Almost everyone I know has been turned down for a loan over the past year.
This Federal Reserve study which says most banks are not tightening lending standards seems counter-intuitive to me.
I used to have over $100,000 in credit card funds available to me. Now it is down below $35,000.
I’ve experienced the credit crunch. My available credit on a number of cards has been reduced.
As long as the debt securitization markets are locked up, there’s not going to be an economic recovery. There’s a fundamental loss of faith in the security markets. People don’t want to buy bonds or stocks backed by securities. Commercial real estate is also dead.
Fewer U.S. banks tightened lending standards for companies and consumers in the third quarter as the economy grew for the first time in more than a year, a Federal Reserve survey showed.
Demand for most types of loans weakened at a smaller number of banks than in the second quarter, the Fed also said Monday in its quarterly Senior Loan Officer survey. For prime residential mortgages, a larger number of banks reported stronger demand, the central bank said.

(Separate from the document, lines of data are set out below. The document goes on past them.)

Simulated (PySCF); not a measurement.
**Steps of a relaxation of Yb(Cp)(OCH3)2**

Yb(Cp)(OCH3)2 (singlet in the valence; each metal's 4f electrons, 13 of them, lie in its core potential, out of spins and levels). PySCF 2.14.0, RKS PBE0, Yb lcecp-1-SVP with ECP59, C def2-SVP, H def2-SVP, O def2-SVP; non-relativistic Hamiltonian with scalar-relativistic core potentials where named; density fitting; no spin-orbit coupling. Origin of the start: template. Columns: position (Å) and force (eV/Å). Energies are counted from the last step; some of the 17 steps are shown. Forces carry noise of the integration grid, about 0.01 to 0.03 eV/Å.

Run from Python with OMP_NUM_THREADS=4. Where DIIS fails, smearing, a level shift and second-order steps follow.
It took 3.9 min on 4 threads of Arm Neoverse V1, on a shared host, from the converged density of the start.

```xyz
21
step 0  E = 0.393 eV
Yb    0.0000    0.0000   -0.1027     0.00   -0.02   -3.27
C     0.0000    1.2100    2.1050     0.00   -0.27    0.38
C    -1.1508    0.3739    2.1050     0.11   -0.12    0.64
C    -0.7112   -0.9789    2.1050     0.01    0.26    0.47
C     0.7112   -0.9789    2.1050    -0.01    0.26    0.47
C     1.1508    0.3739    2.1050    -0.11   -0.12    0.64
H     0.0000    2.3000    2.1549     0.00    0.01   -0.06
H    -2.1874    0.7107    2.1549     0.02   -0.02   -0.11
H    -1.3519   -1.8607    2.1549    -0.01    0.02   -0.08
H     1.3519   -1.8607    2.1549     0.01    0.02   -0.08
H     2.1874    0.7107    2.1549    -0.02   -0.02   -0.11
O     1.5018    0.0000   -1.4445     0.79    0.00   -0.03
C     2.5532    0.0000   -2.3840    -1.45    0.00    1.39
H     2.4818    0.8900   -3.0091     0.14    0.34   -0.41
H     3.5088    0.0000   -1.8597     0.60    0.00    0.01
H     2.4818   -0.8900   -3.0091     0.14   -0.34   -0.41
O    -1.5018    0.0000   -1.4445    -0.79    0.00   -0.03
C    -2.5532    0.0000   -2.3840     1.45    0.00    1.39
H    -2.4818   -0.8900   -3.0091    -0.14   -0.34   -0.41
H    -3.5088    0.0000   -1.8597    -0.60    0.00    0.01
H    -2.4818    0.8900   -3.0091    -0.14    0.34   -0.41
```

The report helps explain why Fed policymakers last week said “tight credit” remains a drag on the economy and pledged to keep their benchmark interest rate near zero for an “extended period.” JPMorgan Chase & Co. is among the banks that have reduced lending in response to stricter underwriting standards for consumer loans and lower demand from companies.
“It will be helpful if the banks were more prepared to lend, because there are creditworthy borrowers that are having difficulty getting credit,” said Brian Bethune, chief financial economist at IHS Global Insight.